Beware the changes proposed to cut energy debt, says Paul Lewis

Later this year energy suppliers will be able to cut off the electricity and gas of people who move home and fail to sign up to an energy provider within about a week. These new proposals by the energy regulator Ofgem are part of a plan to reduce the £4.5 billion of debt that householders currently owe to energy suppliers. The regulator estimates well over £1 billion of it is built up when people move home but do not sign up to a new supplier at once.
Once the change is made (probably this autumn or winter), then when a home changes hands the smart meter would be remotely switched into prepayment mode. The smart meter will have enough money for around a week’s worth of energy – Ofgem has suggested that might be around £30. But when that runs out, the electricity and gas will be cut off if the new occupiers have not taken out a contract with a new energy supplier. Ofgem hopes this will – in its words – “prompt” people into signing up.
Of course, when you move home, you should tell the supplier when you move out and quickly sign up to a provider for your new home. But Ofgem says it takes, on average, more than 70 days after people move into a home before they sign up to a new supplier, partly because the supply continues. That delay stacks up a debt that can be hundreds of pounds for the energy they’ve used but not paid for.

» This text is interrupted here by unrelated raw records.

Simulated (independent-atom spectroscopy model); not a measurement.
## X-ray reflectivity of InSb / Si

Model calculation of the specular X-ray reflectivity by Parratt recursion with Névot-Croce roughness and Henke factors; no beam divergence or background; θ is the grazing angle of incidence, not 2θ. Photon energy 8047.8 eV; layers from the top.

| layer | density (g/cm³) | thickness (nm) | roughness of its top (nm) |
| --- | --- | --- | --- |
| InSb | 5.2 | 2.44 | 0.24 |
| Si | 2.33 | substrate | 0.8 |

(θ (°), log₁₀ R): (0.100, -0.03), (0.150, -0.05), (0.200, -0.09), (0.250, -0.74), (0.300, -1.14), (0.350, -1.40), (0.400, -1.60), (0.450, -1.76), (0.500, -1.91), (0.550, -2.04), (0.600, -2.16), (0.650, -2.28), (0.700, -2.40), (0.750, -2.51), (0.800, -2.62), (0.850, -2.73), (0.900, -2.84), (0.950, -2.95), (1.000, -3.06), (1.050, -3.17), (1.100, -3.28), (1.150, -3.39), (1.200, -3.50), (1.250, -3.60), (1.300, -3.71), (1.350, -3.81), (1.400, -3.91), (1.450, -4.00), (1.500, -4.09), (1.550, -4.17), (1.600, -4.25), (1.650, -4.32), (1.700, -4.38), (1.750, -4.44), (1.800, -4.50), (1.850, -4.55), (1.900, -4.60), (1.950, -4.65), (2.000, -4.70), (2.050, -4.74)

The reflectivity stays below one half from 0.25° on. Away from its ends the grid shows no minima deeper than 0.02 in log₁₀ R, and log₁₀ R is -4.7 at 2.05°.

Ofgem says the change will not only ensure people who move don’t build up a debt. It will also reduce the £52 that is currently included in every energy bill to pay for the cost of that £4.5 billion debt, which it hopes this change will reduce.
The proposed system will still be more generous than those in other countries in Europe and the Americas, where the property is disconnected from supply when there is a change in the tenant or owner.
The new rules will only affect people who move into a home with a smart meter. Homes with dumb meters, which are read manually, are not affected as they cannot be changed to prepayment remotely.